This book is very useful for both writers and editors. Since I’m part of the former group, I think that this book made me aware of what to do and what not to do when writing. I learned a lot.
The exercises were pretty nifty with the way they allowed you to give you hands-on practice. Though, they become quite challenging the more you do them. I learned a lot of editing terms and symbols, but since they were used by hand, the exercises might not be helpful if you use the computer for editing. It’s not bad to do hands-on editing once in a while; it’s like a refresher.
There are a lot of sources and books that the book references and I can’t wait to read them when I get the chance. I think that if I read a lot of these types of books, I think I can expand my writing a lot.
I don’t think there is a fault in this book; it doesn’t mean it isn’t perfect, but it just means that all the information Amy Einsohn put in this book is helpful and necessary. I also love how she put in the common grammar rules as a separate chapter. Sometimes, grammar rules can be hard to remember, so it was nice to get a refresher.

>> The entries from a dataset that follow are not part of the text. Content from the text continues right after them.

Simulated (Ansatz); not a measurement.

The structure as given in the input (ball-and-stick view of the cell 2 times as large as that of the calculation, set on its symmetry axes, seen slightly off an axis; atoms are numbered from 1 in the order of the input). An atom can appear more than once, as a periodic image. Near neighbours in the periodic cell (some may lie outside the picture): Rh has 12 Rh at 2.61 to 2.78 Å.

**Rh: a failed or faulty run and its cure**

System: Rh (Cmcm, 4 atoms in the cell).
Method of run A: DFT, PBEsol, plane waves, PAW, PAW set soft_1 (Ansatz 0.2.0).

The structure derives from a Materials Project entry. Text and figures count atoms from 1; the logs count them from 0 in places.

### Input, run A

I also liked Chapter 15 a lot. Instead of grammar rules, this chapter focused more on the broader areas of editing: organization, expository style, bias-free language, and publishing law. I think this was the most interesting chapter because I learned the most out of it.
Overall, this book is very helpful for editors and writers. Although I don’t plan on getting a copyeditor job anytime soon, I know that I’ll be able to handle it if I get such job thanks to this book.